Greater Augusta Utility District and Winthrop Utilities District officials are considering forming a regional water advisory council.

The proposed new Central Maine Water Council could help the two utility districts deal with areas where they have some overlap with each other, advocates for forming the new joint group say. That’s particularly true of the Carleton Pond watershed, which is in Winthrop, flows into Narrows Pond and is the Winthrop Utilities District’s water source. It’s also where the Greater Augusta Utility District has a mothballed water treatment plant that once treated drinking water pulled from Carleton Pond and sent it to Augusta.

Kirsten Hebert, executive director of Maine Rural Water Association and a voting member of the Greater Augusta Utility District board of trustees, said the two utilities already communicate and work with each other, especially having the Carleton Pond watershed in common. She said forming a regional advisory group could further that relationship, result in better-informed decisions, and potentially result in savings if the districts combine their efforts and leverage their combined buying power.

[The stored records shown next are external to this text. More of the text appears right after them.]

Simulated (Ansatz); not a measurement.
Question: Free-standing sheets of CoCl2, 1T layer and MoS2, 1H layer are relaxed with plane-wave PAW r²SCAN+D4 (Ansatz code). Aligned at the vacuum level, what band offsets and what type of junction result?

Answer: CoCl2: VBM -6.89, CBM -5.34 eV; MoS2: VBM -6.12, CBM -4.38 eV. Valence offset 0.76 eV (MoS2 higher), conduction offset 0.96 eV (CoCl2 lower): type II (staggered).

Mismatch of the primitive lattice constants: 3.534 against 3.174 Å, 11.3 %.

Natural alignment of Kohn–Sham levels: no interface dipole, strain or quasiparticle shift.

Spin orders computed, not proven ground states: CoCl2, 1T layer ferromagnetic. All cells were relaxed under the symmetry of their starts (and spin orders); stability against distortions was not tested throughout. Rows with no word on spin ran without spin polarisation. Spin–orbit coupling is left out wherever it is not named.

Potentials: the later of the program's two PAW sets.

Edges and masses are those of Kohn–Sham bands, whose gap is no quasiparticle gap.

She said the council could coordinate timber harvesting within the watershed, make water source protection plans together, or have watershed protection studies done for both districts rather than both districts having their own, separate studies done.

“They have a shared common watershed, and they’re both doing activities, such as timber harvesting, in the watershed,” Hebert said. “And there are other activities they’re doing singularly now, they could perhaps do together. There are opportunities that might benefit the ratepayers of both districts.”

The consideration of forming the regional water advisory council was prompted by a request, a couple of years ago, from a local snowmobile club for access to Carleton Pond, which is gated off by Greater Augusta Utility District and largely blocked to access by the public.

Carleton Pond, in Winthrop, was Greater Augusta Utility District’s primary source of water from the early 1990s until 2004, when the district switched to three wells near Bond Brook in Augusta. The plant was mothballed after district officials estimated they could meet the district’s water needs with wells instead of the more costly-to-treat surface water and save about $400,000 a year, according to Brian Tarbuck, superintendent of the Augusta-based district. The plant has remained closed since 2004. But Carleton Pond could, with some effort to restart the plant, be a backup water source for Greater Augusta Utility District.

Hebert said the proposed new regional water advisory council could be a good entity to review the idea of opening up access to Carleton Pond and set rules and regulations so it can be done safely and in the interest of both districts.

“If there were opportunity to open up the watershed for recreational use, (the council could help prepare) rules and regulations that would allow access to this beautiful watershed,” she said. “It is a beautiful water body that, right now, has very limited access. If you have two utilities that are sharing the watershed be able to collaborate and produce a uniform set of rules and regulations, it could help put people at ease that it was not just something done haphazardly.”